A Talk with the Author: Lee Gurga
The following short interview first appeared in The Measure of Emptiness (Foster City, California: Press Here, 1991), a collection of haiku and senryu by Lee Gurga, introduced by Jerry Kilbride. See also the Press Here page for this book.
Lee Gurga lives with his wife Jan and sons Ben, A.J., and Alex in Lincoln, a central Illinois town which was christened in 1853 by Abraham Lincoln with the juice of a watermelon. Lee has studied mathematics, Asian studies, and dance. He has worked as a welder, ornamental ironworker, indexer, and bus driver. He currently practices dentistry, and enjoys yoga, tennis, growing wildflowers, and writing haiku. In 1991 he served as vice president of the Haiku Society of America. The following conversation took place between Michael Dylan Welch and the author.

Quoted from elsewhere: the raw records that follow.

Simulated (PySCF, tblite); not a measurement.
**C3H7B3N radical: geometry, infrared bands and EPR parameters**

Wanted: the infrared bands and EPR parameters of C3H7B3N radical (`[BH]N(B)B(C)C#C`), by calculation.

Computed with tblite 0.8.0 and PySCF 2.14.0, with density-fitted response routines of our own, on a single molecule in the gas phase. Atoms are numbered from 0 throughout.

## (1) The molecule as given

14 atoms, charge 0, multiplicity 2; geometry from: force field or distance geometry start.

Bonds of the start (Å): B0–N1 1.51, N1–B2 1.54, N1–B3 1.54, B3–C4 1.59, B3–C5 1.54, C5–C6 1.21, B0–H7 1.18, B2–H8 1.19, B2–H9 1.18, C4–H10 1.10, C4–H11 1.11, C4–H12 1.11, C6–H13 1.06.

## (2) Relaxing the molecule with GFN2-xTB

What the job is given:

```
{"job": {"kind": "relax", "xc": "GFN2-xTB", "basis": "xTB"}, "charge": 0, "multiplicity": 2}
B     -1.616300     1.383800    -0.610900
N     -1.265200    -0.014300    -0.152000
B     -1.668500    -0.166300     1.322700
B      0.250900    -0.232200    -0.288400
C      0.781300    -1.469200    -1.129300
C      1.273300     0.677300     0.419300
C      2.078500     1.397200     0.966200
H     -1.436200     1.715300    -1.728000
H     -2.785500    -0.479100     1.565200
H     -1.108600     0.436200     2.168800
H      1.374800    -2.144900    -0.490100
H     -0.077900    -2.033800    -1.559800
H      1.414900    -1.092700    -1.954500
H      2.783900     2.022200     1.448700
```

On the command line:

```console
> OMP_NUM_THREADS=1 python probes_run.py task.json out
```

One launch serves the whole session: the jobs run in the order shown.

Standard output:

Lee, your first book of haiku, A Mouse Pours Out, was published in 1988 by High/Coo Press. How did you first learn about haiku, how long have you been writing, and what have you learned along the way?
I was not born and raised out here in the cornfields, but up in Chicago. It was there when in high school (1966, I think), that I discovered Blyth’s Haiku on the shelves of a bookstore. His books opened up a new world to me. I tried writing some haiku at the time, and in fact had one published in 1971. As the years passed, I read and reread Blyth’s books, not being aware that there were any other books available, or that there were any other people in the country interested in haiku as I was. In a way this was a disadvantage for me—Blyth is little help to those wanting to learn to write haiku. On the whole, though, I feel well served; by having only Blyth to focus on, his love of haiku permeated me, as did his suggestion that haiku’s most profound use is as a vehicle of awakening.
Through all my moves and changes of direction over the years, I never failed to have at least some of Blyth’s books with me. Volume I wore out and was eventually lost. Volume III likewise. Volumes II and IV remain on my shelf, loved only slightly less than my wife and our children.
I did write a few attempts at haiku from time to time, but only became aware of the North American haiku community in 1985 after seeing a review in Newsweek of William J. Higginson’s Haiku Handbook. What an amazing gift that was! The haiku world was no longer an artifact from the past, but something living and vibrant in which I could participate. Through Bill’s book I was led to Cor van den Heuvel’s Haiku Anthology and Harold Henderson’s Haiku in English and many other books. On the last day of 1985 I sent about a dozen of the poems I had written in the early 80s to Elizabeth Lamb, my “patron saint” of haiku—Our Lady of Santa Fe via Kansas, if you will. To my delight and eternal gratitude, Elizabeth accepted two poems, which were published in Frogpond in February 1987. Since then I have had other poems published, some of which have been well received.
Haiku is a demanding art—one that Judson Jerome has said is easy to learn, but one at which it is very difficult to excel. What motivates you to write haiku?
Several years ago, a friend sent me a set of Ram Dass tapes. In one tape entitled “On Relationships,” Ram Dass explains the concepts of “acquired karma” and “given karma.” As they pertain to relationships, he explained them in this way: An acquired karmic relationship is one you have with the people you interact with in a casual or voluntary activity like, say, bowling. If you stopped bowling, you could stop seeing these people and fall out of relationship with them permanently. On the other hand, a given karmic relationship is different in that you are in relationship with that person or thing whether you want to be or not. For example, one is in relationship with one’s parents or children whether one chooses to be or not. You can choose to ignore that relationship, but even if you break off all contact, you are still in relationship. I feel that my relationship with haiku is of this kind. Even if I choose not to write haiku or not to be involved, the relationship is still there, beckoning. My personal destiny is somehow intertwined with haiku, and has been since the dawning of consciousness in adolescence. I don’t feel this with any other kind of writing, nor with any other activity with the exception of planting trees and wildflowers. But please don’t misunderstand me: this is not to say that I suppose there is anything “special” about my work, or that it is better than the writing of those differently related to haiku. But then, of course, the aim of haiku is “nothing special”—that special “nothing special” that somehow touches us at the core of our being.